Zinc hit a three-week peak on Tuesday after imports of the metal into top consumer China rose, underlining potential shortages, but copper was under pressure on indications of healthy supply. Imports of refined zinc to China increased 21 percent in April to 47,469 tonnes year-on-year while shipments of ore and concentrates jumped 44 percent, customs data showed.
Industry sources said that China is stepping up imports as dwindling global supplies of concentrate following mine closures hit local output of the metal, used to galvanise steel. "Those import numbers showing that China's importing more in April could be evidence showing things are tightening up in China, which is the biggest consumer," said Robin Bhar, head of metals research at Societe Generale.
Copper imports in China, however, fell 41 percent, partly due to tighter credit. "That reflects that the import arb (arbitrage) was essentially closed in the first quarter and has only fleetingly been opened from time to time," Bhar added. London Metal Exchange benchmark zinc closed up 1 percent at $2,658 a tonne after touching $2,669, the highest since May 2. LME three-month copper ended 0.2 percent lower at $5,714 after dipping to an intraday low of $5,666.

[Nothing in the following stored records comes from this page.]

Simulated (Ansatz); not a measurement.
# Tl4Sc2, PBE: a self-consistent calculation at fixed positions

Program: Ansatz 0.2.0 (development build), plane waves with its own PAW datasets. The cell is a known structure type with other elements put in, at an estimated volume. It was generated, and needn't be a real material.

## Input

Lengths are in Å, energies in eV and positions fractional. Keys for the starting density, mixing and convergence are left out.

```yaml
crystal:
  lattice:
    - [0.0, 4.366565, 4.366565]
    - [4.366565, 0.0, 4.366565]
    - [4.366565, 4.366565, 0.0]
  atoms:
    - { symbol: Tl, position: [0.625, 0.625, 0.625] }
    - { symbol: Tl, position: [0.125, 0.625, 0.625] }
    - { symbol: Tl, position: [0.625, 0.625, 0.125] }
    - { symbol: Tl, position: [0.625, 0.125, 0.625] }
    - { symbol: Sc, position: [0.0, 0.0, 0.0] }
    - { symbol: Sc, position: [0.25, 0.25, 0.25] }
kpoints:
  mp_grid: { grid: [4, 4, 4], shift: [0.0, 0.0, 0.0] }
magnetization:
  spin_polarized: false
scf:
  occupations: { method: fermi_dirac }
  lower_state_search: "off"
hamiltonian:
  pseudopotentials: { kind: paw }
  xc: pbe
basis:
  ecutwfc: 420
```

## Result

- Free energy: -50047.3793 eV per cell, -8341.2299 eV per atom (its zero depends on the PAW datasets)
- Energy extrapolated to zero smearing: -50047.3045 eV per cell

The global world refined copper market showed a 93,000 tonnes surplus in February, compared with a 55,000 tonnes surplus in January, the International Copper Study Group (ICSG) said in its latest monthly bulletin.
LME lead rose 0.2 percent to end at $2,069. On-warrant LME lead stocks, those not earmarked for delivery, jumped by a quarter and nearby tightness in lead spreads dissolved. The cash over the three-month contract flipped to a $23.25 discount, the widest since July 2014, after having been at a $34.50 premium in late April. LME aluminium shed 0.3 percent to finish at $1,943 after Chinese exports of semi-finished products rose 8.1 percent in April to 380,000 tonnes.
"China April exports rose ... in further signs that the much discussed potential capacity cuts are yet to take hold," Alastair Munro at broker Marex Spectron said in a note. The LME price retreated 0.5 percent to close at $9,345 after Chinese ore imports surged 48 percent. "Recovering ore exports from the Philippines were responsible for the bulk the April rebound," Trace Xian Liao at Citi said in a note. Tin prices finished up 0.1 percent at $20,500.